Wednesday, 20 November 2013

As Above, So Below



Oh, hello! Time to tell you a bit about Constellation and Moonmoth
Let's get conceptual up in here! Okay, that was lame, I am not going to write this post like a Brooklyn-based rapper from the 90's, because thats no fun for anyone. except me. Because then I could shamelessly use terms like 'what the hizzle', Wonder, no! This blog is no place for such nonsense. Let us proceed in a dignified manner.


Symbolism of opposition, or themes of binary opposites, are methods used by humankind to attempt to define abstract concepts such as life and death, positive and negative, love and hatred etc. These abstract concepts are compared and contrasted against each other so that they can be better understood, and have been the inspiration for many myths, as well as serving as the inspiration for my illustrations. As seen with myths and folktales, visual metaphor in the form of symbolism is also incorporated into the imagery above, thereby constructing a 'visual myth'. 

Giving these dichotomies of our existence material form is a conceptual strategy I persue in many of my illustrations. Both Moonmoth and it's sister illustration, Constellation, explore the ineffable concepts of death and the afterlife by contrasting dualities of life and death, night and day, and Animus and Anima, as myths are said to do.  Animal symbolism is used in both images to portray a psychopomp (hee!), which in Greek mythology refers to a guide for souls on their journey to the place for the dead. According to many traditions, animal psychopomps frequently occur as a winged creature such as a bird or butterfly, hence the incorporation of moths in these pictures. As you may know by now, I am a great lover of critters, but generally tend to steer clear of insects. I am, however, quite fascinated by moths. I love that they are nocturnal creatures, only coming out at night, yet so drawn to light. And their  inherently self-destructive nature. They seem so contradictory, mysterious and lovely, and I'm quite sure that they will continue cropping up in my work. 

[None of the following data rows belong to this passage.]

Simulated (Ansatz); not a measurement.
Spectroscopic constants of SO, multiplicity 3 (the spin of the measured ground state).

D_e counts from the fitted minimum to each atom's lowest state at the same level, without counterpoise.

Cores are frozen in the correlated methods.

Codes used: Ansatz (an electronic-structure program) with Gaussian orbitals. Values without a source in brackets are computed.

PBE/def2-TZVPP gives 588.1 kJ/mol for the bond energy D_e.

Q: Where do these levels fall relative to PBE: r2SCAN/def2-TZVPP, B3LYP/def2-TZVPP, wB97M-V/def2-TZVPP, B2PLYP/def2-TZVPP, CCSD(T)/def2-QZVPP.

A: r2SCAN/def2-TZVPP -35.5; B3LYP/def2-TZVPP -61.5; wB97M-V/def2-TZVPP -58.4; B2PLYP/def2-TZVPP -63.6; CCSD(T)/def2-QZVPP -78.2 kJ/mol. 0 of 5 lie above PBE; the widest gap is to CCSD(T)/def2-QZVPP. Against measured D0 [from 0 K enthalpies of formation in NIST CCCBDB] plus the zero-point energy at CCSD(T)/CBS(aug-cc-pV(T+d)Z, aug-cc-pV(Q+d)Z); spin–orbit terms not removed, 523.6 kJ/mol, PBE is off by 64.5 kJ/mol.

The originals are hand drawn on Fabriano, and I've embossed the sun and moon in Constellation, as well as the figure on the right in Moonmoth. I've used a technique known as chine colle for the moths, and there was also a little watercolour used in Moonmoth to represent the dark moth-shaped shadow at the bottom of the image. Both illustrations translate beautifully into giclee prints and are available for purchase.